In Java 17, pattern matching for switch statements was introduced as a standard feature. This enhancement allows you to simplify and streamline switch statements by combining pattern matching and switch expressions. It improves code readability and reduces boilerplate code.
Here’s an example that demonstrates the usage of pattern matching for switch statements:
public String getShapeType(Shape shape) {
return switch (shape) {
case Circle c -> "Circle with radius " + c.getRadius();
case Rectangle r -> "Rectangle with width " + r.getWidth() + " and height " + r.getHeight();
case Square s -> "Square with side length " + s.getSideLength();
default -> "Unknown shape";
};
}
In the example, we have a method getShapeType() that takes an object of the Shape class as a parameter. The switch statement uses pattern matching to match the specific subclass of Shape and perform corresponding actions.
The cases in the switch statement use the arrow -> syntax to introduce a pattern. Each pattern consists of the subclass name followed by a variable name (c, r, s) that can be used within the case block to access specific properties of the matched object.
The code inside each case block executes when a match is found. In this example, we return a string representation of the shape type along with some specific details.
The default case handles situations where no match is found.
Pattern matching for switch simplifies switch statements by eliminating the need for explicit type casting or using instanceof checks. It also allows for more concise code and better expressiveness when working with complex class hierarchies.

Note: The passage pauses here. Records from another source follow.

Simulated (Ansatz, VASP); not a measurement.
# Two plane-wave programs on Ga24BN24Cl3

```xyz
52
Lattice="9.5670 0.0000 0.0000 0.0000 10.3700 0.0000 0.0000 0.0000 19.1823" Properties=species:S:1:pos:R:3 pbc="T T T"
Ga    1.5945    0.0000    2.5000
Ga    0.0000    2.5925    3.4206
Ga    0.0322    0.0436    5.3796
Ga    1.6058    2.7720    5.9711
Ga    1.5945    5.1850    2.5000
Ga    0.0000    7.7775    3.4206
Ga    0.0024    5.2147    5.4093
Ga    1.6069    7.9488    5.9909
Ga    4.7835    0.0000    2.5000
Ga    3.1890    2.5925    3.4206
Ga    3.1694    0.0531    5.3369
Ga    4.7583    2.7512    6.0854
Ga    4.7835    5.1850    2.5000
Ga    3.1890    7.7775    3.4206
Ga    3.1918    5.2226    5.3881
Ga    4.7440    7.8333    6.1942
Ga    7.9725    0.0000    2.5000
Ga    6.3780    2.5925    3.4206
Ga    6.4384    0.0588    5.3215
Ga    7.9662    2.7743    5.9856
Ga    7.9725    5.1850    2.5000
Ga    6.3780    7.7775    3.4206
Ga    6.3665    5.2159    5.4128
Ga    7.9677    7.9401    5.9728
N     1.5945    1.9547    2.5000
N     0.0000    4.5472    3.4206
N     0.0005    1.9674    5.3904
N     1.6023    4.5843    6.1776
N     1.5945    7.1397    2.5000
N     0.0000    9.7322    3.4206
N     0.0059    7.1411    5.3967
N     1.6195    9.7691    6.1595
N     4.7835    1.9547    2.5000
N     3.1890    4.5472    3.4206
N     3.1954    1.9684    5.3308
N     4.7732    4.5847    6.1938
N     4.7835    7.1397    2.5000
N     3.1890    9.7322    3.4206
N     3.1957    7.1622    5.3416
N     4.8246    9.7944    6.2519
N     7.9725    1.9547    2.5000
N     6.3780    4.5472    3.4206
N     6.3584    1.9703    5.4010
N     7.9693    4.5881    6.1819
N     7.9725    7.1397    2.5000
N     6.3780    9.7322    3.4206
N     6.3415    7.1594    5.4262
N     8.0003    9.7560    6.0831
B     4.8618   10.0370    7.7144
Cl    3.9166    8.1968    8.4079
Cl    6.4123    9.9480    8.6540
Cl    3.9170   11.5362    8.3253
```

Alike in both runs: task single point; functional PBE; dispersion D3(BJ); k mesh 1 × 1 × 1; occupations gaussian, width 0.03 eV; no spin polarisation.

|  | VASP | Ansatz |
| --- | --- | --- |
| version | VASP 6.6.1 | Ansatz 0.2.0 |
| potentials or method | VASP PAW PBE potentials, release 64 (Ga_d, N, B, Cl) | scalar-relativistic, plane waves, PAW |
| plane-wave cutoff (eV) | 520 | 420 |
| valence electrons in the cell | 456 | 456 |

Note that the pattern matching for switch is part of the ongoing efforts to enhance pattern matching in Java and is subject to further improvements and refinements in future Java versions.
Real time Example:
public class UserProcessor {
public void processUser(User user) {
switch (user) {
case Admin admin -> processAdmin(admin);
case Customer customer -> processCustomer(customer);
case Guest -> processGuest();
default -> throw new IllegalArgumentException("Invalid user");
}
}
private void processAdmin(Admin admin) {
// Process admin user
System.out.println("Processing admin user: " + admin.getName());
}
private void processCustomer(Customer customer) {
// Process customer user
System.out.println("Processing customer user: " + customer.getName());
}
private void processGuest() {
// Process guest user
System.out.println("Processing guest user");
}
public static void main(String[] args) {
UserProcessor processor = new UserProcessor();
User user1 = new Admin("John");
User user2 = new Customer("Alice");
User user3 = User.Guest;
processor.processUser(user1);
processor.processUser(user2);
processor.processUser(user3);
}
}
// User class hierarchy
sealed interface User permits Admin, Customer {
String getName();
}
final class Admin implements User {
private final String name;
public Admin(String name) {
this.name = name;
}
public String getName() {
return name;
}
}
final class Customer implements User {
private final String name;
public Customer(String name) {
this.name = name;
}
public String getName() {
return name;
}
}
enum User {
Guest
}
In this example, we have a User class hierarchy consisting of an interface User and two implementations Admin and Customer. We also have a Guest user represented as an enum constant.
The UserProcessor class contains a processUser method that accepts a User object and performs different actions based on the user’s type. With the introduction of pattern matching for switch, we can use patterns to match the user type and process them accordingly.
Inside the switch statement, each case specifies a pattern followed by an arrow (->) and the corresponding code block. For example, case Admin admin -> processAdmin(admin) matches when the user is of type Admin and assigns it to the variable admin. Similarly, case Customer customer -> processCustomer(customer) matches when the user is of type Customer and assigns it to the variable customer. The case Guest -> processGuest() matches when the user is of type Guest.
The default case handles any other user types that are not explicitly matched. In this example, if an invalid user is provided, an IllegalArgumentException is thrown.
By using pattern matching for switch, the code becomes more concise and easier to read. It eliminates the need for explicit type checking and casting, making the code more maintainable and less error-prone.
Note: The code example assumes Java 17 or a later version is being used, as pattern matching for switch was introduced in Java 17.